Thursday, December 23, 2010

Not the only hot land market...

I have written before about the interest in Africa by nations looking to secure food supplies, but the speed of the acquisitions is accelerating, it seems.
A World Bank study released in September tallied farmland deals covering at least 110 million acres — the size of California and West Virginia combined — announced during the first 11 months of 2009 alone. More than 70 percent of those deals were for land in Africa, with Sudan, Mozambique and Ethiopia among those nations transferring millions of acres to investors.
Before 2008, the global average for such deals was less than 10 million acres per year, the report said. But the food crisis that spring, which set off riots in at least a dozen countries, prompted the spree. The prospect of future scarcity attracted both wealthy governments lacking the arable land needed to feed their own people and hedge funds drawn to a dwindling commodity.
“You see interest in land acquisition continuing at a very high level,” said Klaus Deininger, the World Bank economist who wrote the report, taking many figures from a Web site run by Grain, an advocacy organization, because governments would not reveal the agreements. “Clearly, this is not over.” [More]
While we are fixated on Asia the real frontier could be the dark continent.  Mostly because we are so poor at geography as an inward-looking profession, we miss how big a deal developing Africa could be.  Maybe this map will help.

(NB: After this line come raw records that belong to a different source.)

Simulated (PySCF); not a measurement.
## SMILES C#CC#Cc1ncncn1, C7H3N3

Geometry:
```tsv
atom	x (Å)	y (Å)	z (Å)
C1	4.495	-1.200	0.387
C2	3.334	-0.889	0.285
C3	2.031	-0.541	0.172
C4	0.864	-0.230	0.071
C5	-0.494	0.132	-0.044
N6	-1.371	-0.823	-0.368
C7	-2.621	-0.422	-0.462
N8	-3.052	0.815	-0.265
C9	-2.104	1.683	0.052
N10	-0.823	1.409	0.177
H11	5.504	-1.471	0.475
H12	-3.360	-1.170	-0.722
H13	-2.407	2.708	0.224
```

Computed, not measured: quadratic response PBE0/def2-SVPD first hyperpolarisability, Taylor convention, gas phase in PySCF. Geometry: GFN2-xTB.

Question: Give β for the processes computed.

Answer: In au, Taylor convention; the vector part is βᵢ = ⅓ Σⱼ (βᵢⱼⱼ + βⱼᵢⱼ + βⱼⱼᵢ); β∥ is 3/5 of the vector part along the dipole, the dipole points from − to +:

[Click to enlarge] [Source]

I also keep in mind that woefully underdeveloped land often experiences enormous productivity gains with the first application of ag technology. Global production will get far more lift from taking Africa to say, 50 bpa corn than the US to 200 bpa.  Not too mention the millions lifted from subsistence lives.

[Source]

This type of development is uncomfortably close to colonialism, but I am having a harder and harder time to decide whether a colonial period is the worst outcome from countries who cannot rise above tribalism to advance.  To be sure some native culture is trampled, but any advancement would necessarily mean some losses.

It can't be any worse than the extraction industries that dominate too many poor countries.